On May 31, 2011, we entered into a securities purchase agreement with certain buyers pursuant to which we sold the Notes and Warrants. Both the Notes and Warrants contain “down round” provisions, which provides that if the Company makes certain dilutive issuances, the conversion price of the Notes and the strike price of the Warrants will be lowered to the per share price paid in the applicable dilutive issuance. The Company is required to repay the Notes in six equal monthly installments commencing on December 31, 2011 and ending on May 31, 2012, either in cash or in shares of its common stock. The Company does not currently have sufficient cash available to repay the Notes. If the Company chooses to utilize shares of its common stock to repay the Notes, the value of the Company’s shares will be equal to the lower of the conversion price then in effect or 85% of the average closing bid prices of its common stock during the 20 trading day period prior to payment of the installment amount. Both the down round terms of the Notes and Warrants, and the payment of the installments in stock rather than cash could result in significant dilution to current stockholders.

PLAN OF DISTRIBUTION (***red hilites are mine)

We are registering the shares of common stock issuable upon conversion of the Notes and exercise of the Warrants to permit the resale of these shares of common stock by the holders of the Notes and Warrants from time to time after the date of this prospectus. We will not receive any of the proceeds from the sale by the selling stockholders of the shares of common stock. We will bear all fees and expenses incident to our obligation to register the shares of common stock.

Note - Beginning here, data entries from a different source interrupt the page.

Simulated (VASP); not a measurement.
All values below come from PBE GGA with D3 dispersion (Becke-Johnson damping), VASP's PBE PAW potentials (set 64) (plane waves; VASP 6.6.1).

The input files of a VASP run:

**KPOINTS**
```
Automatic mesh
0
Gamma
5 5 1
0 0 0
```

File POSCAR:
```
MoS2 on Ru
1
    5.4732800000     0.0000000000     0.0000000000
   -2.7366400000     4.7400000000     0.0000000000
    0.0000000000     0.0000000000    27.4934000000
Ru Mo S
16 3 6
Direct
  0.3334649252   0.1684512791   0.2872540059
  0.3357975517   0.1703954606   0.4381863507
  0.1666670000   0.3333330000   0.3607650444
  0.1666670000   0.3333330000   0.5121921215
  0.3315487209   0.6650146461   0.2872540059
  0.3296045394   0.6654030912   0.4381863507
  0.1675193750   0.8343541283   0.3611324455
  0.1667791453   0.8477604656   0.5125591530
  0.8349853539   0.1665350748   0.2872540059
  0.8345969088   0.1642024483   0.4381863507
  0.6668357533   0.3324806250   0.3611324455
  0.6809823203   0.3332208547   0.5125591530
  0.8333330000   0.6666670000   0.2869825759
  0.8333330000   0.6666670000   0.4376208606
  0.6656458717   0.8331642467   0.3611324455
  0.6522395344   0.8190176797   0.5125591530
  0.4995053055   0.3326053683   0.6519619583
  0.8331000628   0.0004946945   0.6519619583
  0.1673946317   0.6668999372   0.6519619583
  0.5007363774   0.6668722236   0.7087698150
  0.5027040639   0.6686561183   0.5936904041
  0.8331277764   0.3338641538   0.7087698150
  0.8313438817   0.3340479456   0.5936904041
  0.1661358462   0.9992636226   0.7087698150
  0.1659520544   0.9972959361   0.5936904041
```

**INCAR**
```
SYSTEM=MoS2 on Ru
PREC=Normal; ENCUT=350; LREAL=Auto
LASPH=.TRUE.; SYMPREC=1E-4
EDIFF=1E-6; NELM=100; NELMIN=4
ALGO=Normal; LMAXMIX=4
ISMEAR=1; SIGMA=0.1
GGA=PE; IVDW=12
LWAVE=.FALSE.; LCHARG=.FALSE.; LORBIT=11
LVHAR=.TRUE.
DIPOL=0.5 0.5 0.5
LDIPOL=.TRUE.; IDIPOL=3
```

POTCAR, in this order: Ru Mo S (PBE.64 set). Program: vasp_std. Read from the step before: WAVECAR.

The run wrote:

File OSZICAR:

The selling stockholders may sell all or a portion of the shares of common stock held by them and offered hereby from time to time directly or through one or more underwriters, broker-dealers or agents. If the shares of common stock are sold through underwriters or broker-dealers, the selling stockholders will be responsible for underwriting discounts or commissions or agent’s commissions. The shares of common stock may be sold in one or more transactions at fixed prices, at prevailing market prices at the time of the sale, at varying prices determined at the time of sale or at negotiated prices. These sales may be effected in transactions, which may involve crosses or block transactions, pursuant to one or more of the following methods:

· on any national securities exchange or quotation service on which the securities may be listed or quoted at the time of sale;

· in the over-the-counter market;

· in transactions otherwise than on these exchanges or systems or in the over-the-counter market;

· through the writing or settlement of options, whether such options are listed on an options exchange or otherwise;

· ordinary brokerage transactions and transactions in which the broker-dealer solicits purchasers;

· block trades in which the broker-dealer will attempt to sell the shares as agent but may position and resell a portion of the block as principal to facilitate the transaction;

· purchases by a broker-dealer as principal and resale by the broker-dealer for its account;

· an exchange distribution in accordance with the rules of the applicable exchange;

· privately negotiated transactions;

Page 32

· short sales made after the date the Registration Statement is declared effective by the SEC;

· broker-dealers may agree with a selling securityholder to sell a specified number of such shares at a stipulated price per share;

· a combination of any such methods of sale; and

· any other method permitted pursuant to applicable law.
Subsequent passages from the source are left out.